Search code examples
elasticsearchamazon-s3logstash

Export 50 GB Elasticsearch indices to S3 as JSON/text


I need to export a large number of Elasticsearch indices to S3 in JSON format, where each index is around 50GB in size. I've been looking into a number of ways of doing this, but I need the most time efficient method, due to the size of the data.

I tried elasticdump, but from testing this out, I think it stores the whole index in memory before dumping it as a file to S3. So I'd need an EC2 instance with memory in excess of 50G. Is there any way of getting it to dump a series of smaller sized files instead of one huge file?

There are other options like using Logstash, or python's Elasticsearch library with possible helpers to do the operation.

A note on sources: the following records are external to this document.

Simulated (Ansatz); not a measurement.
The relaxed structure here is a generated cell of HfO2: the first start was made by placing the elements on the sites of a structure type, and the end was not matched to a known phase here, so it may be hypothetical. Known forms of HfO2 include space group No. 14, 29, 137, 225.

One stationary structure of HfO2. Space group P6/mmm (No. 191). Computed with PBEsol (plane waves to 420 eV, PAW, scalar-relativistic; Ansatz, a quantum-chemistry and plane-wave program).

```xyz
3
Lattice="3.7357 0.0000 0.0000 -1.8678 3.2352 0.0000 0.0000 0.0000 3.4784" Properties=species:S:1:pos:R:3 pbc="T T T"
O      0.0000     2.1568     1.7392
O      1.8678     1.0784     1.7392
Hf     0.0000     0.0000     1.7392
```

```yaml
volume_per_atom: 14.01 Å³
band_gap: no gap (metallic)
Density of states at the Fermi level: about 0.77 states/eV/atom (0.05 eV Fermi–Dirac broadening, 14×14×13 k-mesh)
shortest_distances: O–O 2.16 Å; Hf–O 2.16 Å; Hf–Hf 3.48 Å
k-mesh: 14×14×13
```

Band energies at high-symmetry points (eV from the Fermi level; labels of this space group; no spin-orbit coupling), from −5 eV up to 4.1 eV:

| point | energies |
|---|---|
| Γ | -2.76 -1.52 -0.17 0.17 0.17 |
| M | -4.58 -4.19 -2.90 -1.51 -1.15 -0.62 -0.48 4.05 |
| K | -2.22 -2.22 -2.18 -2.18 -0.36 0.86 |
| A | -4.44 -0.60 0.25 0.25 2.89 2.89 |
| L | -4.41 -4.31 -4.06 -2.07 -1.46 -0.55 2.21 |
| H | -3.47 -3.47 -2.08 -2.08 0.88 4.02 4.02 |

What would be the best method for this?


Solution

  • ES to S3 Logstash Pipeline

    To move raw json from Elasticsearch to S3 bucket, you can use the s3 output in logstash pipeline. Here is the example pipeline to follow

    input {
      elasticsearch {
        hosts => ["localhost:9200"]
        index => "myindex-*"
        query => '{ "query": { "match_all": {} } }'
      }
    }
    
    filter {
      # Your filter configuration here
    }
    
    output {
      s3 {
        bucket => "BUCKET_NAME"
        region => "us-east-1"
        access_key_id => "ACCESS_KEY"
        secret_access_key => "SECRET_KEY"
        canned_acl => "private"
        prefix => "logs/" # Optional 
        time_file => 300
        codec => json_lines {}
        codec => plain {
          format => "%{[message]}"
        }
      }
    }
    
    

    S3 output plugin - parameters

    • bucket: The name of the S3 bucket to save the data to.
    • region: The AWS region that the S3 bucket is located in.
    • access_key_id: The AWS access key ID with permission to write to the S3 bucket.
    • secret_access_key: The AWS secret access key associated with the access key ID.
    • prefix: A prefix to be added to the object key of the saved data.
    • time_file: The maximum time in seconds to buffer data before flushing it to S3. ex: time_file => 300 5 minutes (5 minutes * 60 seconds per minute = 300 seconds).
    • codec: The codec used to encode the data to be saved. In this example, we are using two codecs - json_lines to encode the JSON data, and plain to format the data as a string.

    If you are running this pipeline in ECS Container or EC2 you don't need to provide the ACCESS_KEY and SECRET_KEY, you can create the role and assign to ECS or EC2 for security reasons.